This catalogue focuses on a series of paintings made of discarded euro banknotes. These imposing fields of colour produced by the synthesis of the original banknotes are part of a greater investigation that seeks to remobilise devalued material. With a foreword by Jean Capeille.
“The story of the success enjoyed by pulp magazines comes down to a principle of coherence. Narratives of what are considered to be minor puzzles—science fiction episodes, police investigations, erotic pretexts—find, in pulp paper, the "inferior" material base that makes their widespread distribution possible. According to this tautological justification, the sophistication of the object refers back to the supposed sophistication of its content. The operation that Christodoulos Panayiotou executes with his Pulp Paintings represents a crack in this principle of causality. He imposes a compact, flat form on a pile of demonetised banknotes salvaged from the Banque de France, creating paper pulp from shredded money that by the end of the process will have conserved nothing of its original composition except a residual manifestation of pigment. Nothing remains of this invalidated material apart from a new colour produced by the synthesis of the original banknotes. It is said of colour that it represents the substance of the object: in this sense it is as if "money laundering" was money's ultimate fate—that which doesn't readily "show its colour" finally sets it up as the sole guarantee of its own reality.”
Jean Capeille
Published on the occasion of the artist's exhibition at galerie Kamel Mennour, Paris, from October 15 to November 24, 2018.

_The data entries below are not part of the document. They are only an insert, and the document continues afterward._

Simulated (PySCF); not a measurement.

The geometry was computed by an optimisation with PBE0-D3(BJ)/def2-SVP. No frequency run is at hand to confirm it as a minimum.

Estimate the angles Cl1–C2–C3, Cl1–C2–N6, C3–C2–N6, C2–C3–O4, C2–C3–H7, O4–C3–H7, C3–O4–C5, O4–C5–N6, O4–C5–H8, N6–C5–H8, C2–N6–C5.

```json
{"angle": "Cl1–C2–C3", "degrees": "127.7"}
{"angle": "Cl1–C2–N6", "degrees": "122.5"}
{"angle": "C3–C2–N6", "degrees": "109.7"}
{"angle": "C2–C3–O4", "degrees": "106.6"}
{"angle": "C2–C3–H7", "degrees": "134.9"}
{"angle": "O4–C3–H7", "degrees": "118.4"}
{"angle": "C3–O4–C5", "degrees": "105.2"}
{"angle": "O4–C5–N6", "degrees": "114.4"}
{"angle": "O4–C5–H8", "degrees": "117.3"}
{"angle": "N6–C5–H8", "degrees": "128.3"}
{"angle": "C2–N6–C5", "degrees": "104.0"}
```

Christodoulos Panayiotou's (born 1978 in Limassol, Cyprus) wide-ranging research focuses on the identification and uncovering of hidden narratives in the visual records of history and time.
Solo exhibitions of his work have been held (amongst others) at the 56th Venice Biennial, The Cyprus Pavilion; Camden Arts Centre, London; Musée d'Orsay, Paris; Casa Luis Barragán, Mexico City; Moderna Museet, Stockholm; Kunsthalle Zürich; Casino Luxembourg; CCA Kitakyushu; Museum of Contemporary Art, St. Louis; Museum of Contemporary Art, Leipzig; Centre d'Art Contemporain de Brétigny; and at Point Center of Contemporary Art, Nicosia. In 2019 he collaborated on the conception of the Emma Kunz - Visionary Drawings exhibition at the Serpentine Gallery. His work was also shown in a number of group exhibitions including: the 8th Melle Biennale; the 14th Lyon Biennial; the 13th Sharjah Biennial; dOCUMENTA (13), Kassel; 8th Berlin Biennale; 7th Liverpool Biennial; Hammer Museum, Los Angeles; Centre Pompidou, Paris; Museion, Bolzano; Migros Museum, Zürich; CCA Wattis Institute for Contemporary Arts, San Francisco; Joan Miro Foundation, Barcelona; Witte de With, Rotterdam; Bonniers Konsthall, Stockholm; Philadelphia Museum of Art; Ashkal Alwan Center for Contemporary Arts, Beirut; Artist Space, New York; MoCA Miami.